Staying Vertical

A sexy French film, but not a wall-to-wall boner fest.

Staying Vertical (Photo by Thierry Valletoux)

Though Alain Guiraudie’s Staying Vertical isn’t a wall-to-wall boner-fest like his previous film, Stranger by the Lake, it’s still very much an examination of how its male characters interact with their world and their own masculinity.
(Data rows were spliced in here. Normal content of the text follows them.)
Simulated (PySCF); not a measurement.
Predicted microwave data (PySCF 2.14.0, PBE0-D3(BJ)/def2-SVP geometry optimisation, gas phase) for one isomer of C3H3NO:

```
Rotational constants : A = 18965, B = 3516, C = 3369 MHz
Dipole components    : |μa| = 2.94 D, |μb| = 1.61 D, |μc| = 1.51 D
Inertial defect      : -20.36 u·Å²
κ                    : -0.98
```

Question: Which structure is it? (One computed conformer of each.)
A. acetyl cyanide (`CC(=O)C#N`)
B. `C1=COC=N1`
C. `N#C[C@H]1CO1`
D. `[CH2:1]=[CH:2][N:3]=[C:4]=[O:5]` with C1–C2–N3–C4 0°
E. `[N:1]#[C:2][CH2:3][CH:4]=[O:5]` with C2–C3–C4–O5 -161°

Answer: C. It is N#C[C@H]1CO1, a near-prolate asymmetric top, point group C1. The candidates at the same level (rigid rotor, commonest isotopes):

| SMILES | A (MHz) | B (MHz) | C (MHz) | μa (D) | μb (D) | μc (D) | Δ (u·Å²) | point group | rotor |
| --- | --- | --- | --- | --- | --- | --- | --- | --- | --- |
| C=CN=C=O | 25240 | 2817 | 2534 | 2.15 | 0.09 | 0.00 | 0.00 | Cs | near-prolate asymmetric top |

Léo (Damien Bonnard) is a screenwriter wandering through the idyllic South of France hoping to see a wolf, all while procrastinating over his latest script. He has a child with shepherdess Marie (India Hair) and moves in with her, her two young sons, and her father Jean-Louis (Raphaël Thiéry, playing a Gallic John C. Reilly if there ever was one). Marie soon takes her sons and abandons Léo with the infant, leaving him rudderless and yet giving him more time to stalk young twink Yoan (Basile Meilleurat), who crashes with spectacularly racist old codger Marcel (Christian Bouillette).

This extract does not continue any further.